ICE: The Bosses’ Weapon of Choice

ICE isn't just a racist agency — it's a brutal instrument of class domination that helps bosses exploit their immigrant workers with impunity.

Protesters march to offices of the US Immigration and Customs Enforcement (ICE) on July 13, 2019 in Chicago, Illinois. (Nuccio DiNuzzo / Getty Images)

Last week, ICE (Immigration and Customs Enforcement) raided seven different Mississippi Koch Foods poultry plants, detaining nearly seven hundred people in its biggest roundup in over a decade.

The brutality on display was striking: undocumented workers ripped from their families, their children and dependents treated with an utter lack of compassion. It was par for the course for an agency that sees due process as an afterthought and instilling fear as its animating mission. As many others have put it, “the cruelty is the point.”

But this particular raid wasn’t just (cruel) business as usual for ICE. It came on the heels of a $3.75 million settlement from Koch Foods for claims of racial discrimination, national origin discrimination, and sexual harassment of Mississippi plant workers by their supervisors.

The Suit

In a press release earlier this year, the Equal Employment Opportunity Commission (EEOC) described the “hostile work environment” that Koch Foods had created for its employees:

EEOC alleges that supervisors touched and/or made sexually suggestive comments to female Hispanic employees, hit Hispanic employees and charged many of them money for normal everyday work activities. Further, a class of Hispanic employees was subject to retaliation in the form of discharge and other adverse actions after complaining.

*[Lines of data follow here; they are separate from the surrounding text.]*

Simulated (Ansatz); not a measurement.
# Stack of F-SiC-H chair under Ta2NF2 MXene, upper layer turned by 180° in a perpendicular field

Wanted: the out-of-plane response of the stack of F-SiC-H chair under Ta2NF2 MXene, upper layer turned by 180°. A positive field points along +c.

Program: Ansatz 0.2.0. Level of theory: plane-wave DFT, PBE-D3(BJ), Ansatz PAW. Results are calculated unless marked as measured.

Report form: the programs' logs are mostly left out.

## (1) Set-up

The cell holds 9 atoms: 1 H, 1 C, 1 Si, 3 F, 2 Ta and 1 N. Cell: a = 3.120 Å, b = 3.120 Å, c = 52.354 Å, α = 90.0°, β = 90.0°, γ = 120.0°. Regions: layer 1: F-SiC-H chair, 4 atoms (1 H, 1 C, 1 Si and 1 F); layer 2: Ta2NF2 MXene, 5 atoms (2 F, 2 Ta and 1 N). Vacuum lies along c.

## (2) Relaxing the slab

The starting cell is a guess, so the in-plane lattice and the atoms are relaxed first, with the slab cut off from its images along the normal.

After receiving claims of discrimination from eleven plant workers, the agency had filed a class-action lawsuit against the company that would ultimately drag on for eight years.

Koch Foods has faced similar suits stemming from wage theft and discrimination in the past.

The harsh conditions Koch Foods workers endured aren’t unique to their employer, industry, or location. According to an agency report, the EEOC resolved 90,558 charges of discrimination last year. Retaliation by employers “continued to be the most frequently filed charge filed with the agency (51.6%), followed by sex, disability and race.” Retaliation in this context means any adverse action an employer takes against a worker for engaging in legally protected activity, such as making a harassment complaint. While not every complaint was resolved in the reporting victim’s favor, the data also doesn’t account for the untold number of unreported abuses that workers across all sectors experience. The appalling conditions at Koch Food plants weren’t the product of a few mean-spirited supervisors; they are common, systemic features of the modern US workplace, where companies are granted enormous power over their employees.

The deck is especially stacked against undocumented workers. While the law considers employer threats to report an employee’s undocumented status illegal retaliation, ICE is almost always permitted to act on an employer’s report and then use its own discretion. ICE has proven repeatedly that the courts are unsafe places for immigrants seeking to safeguard their rights. Any undocumented worker who refuses to be cowed and raises their voice also risks being ripped from their homes. And it’s possible that that’s exactly what Koch Foods had in mind.

Selective Enforcement

This raises an important question: If the government insists on criminalizing employees that work in the United States without status, why don’t they penalize businesses that employ undocumented workers with equal vigor? The answer is simple: ICE is a coercive tool used to ensure that undocumented workers remain scared and vulnerable.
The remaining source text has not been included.